States to get token marine debris cleanup funding
It’s been described as a “slow-motion environmental disaster” that could take years to unfold. The March 2011 earthquake and tsunami in Japan unleashed hundreds of thousands of tons of household, industrial and environmental detritus into the Pacific Ocean… some of which has already made it to shore on the West Coast of the U.S., but much more is likely out there.
The National Oceanic and Atmospheric Administration announced yesterday it will provide a quarter-million dollars in grants to five west coast states to help pay for the cleanup. But Alaska Senator Mark Begich quickly deemed the amount “woefully inadequate”. The Democrat says the $50-thousand that each state will receive isn’t even enough to clean up one beach.
He’s requested the Federal Government provide at least $45-million to pay for the job.
Volunteers have picked up a large amount of broken pieces of insulating foam and dozens of fishing floats, along with water bottles over the past few months in the Florence area alone. Seasonal wind patterns are expected to prevent any sizable landfalls over the next few months, but experienced beach combers say when winter storms bring westerly winds there could be another onslaught.

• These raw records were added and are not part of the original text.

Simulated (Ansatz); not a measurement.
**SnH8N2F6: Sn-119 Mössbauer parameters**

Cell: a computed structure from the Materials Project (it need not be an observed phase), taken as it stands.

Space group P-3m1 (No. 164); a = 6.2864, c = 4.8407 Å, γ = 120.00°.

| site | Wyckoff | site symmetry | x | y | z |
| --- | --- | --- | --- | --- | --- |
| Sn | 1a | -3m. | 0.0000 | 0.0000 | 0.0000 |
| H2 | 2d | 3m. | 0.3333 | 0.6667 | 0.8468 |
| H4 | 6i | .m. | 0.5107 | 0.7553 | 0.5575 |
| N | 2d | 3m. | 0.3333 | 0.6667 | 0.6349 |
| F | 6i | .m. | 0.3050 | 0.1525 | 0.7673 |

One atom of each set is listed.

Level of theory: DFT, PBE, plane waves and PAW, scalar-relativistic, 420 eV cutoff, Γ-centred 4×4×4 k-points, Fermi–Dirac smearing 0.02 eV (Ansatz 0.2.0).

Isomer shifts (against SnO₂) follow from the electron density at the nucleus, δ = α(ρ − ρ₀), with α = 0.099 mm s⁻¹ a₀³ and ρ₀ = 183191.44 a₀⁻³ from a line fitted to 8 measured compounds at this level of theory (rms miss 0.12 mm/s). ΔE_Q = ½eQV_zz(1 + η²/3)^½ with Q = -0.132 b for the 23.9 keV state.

More Fire Weather On the Way
Good weekend weather helped firefighters in the eastern portion of the state get the upper hand on large blazes, but forecasters say thunderstorms could spark a new round this week. The National Weather Service has issued a red-flag warning for northeastern Oregon and Southeastern Washington for the next several days. Firefighters took advantage of lower temperatures and higher humidity to fully contain the Long Draw Fire that scorched more than 900 square miles east of Steens Mountain.
Fire Resist Your Home
The Oregon State Fire Marshall and the State Department of Forestry say it’s not too late to help prepare your home for a wildfire defense… even on the West side of Oregon. State Fire Marshall Jim Walker says the most critical factor is to remove or reduce flammable fuels with a 100-foot safety zone around your home. Clean needles and leaves off your roof and out of the gutters and keep nearby trees and shrubs pruned. More information on how to keep your home fire safe can be found at www.firewise.org.
School Levy Extension Request Possible
Elected officials will meet tomorrow evening to begin discussions on how to go about winning voter approval of another special tax levy to help fund schools. The current “local operating levy” approved by voters three years ago provides just over one-million dollars each year to Siuslaw Schools. It will expire in 2013. Siuslaw School Board members will hold a special work session tomorrow evening following their regular monthly meeting at the district office on Oak Street.
What Kind of Whale?
Gray whales aren’t the only species of sea-going mammals that can be spotted off the Oregon Coast. They’re just now beginning to show up in Northwest waters after spending the spring feeding and rearing young near Mexico. Barb Lagerquist with the Oregon State Hatfield Marine Science Center in Newport says humpback and blue whales are also visible from time to time. Lagerquist says they typically stay further from shore than the grays, but occasionally can be spotted from higher vantage points along the coast.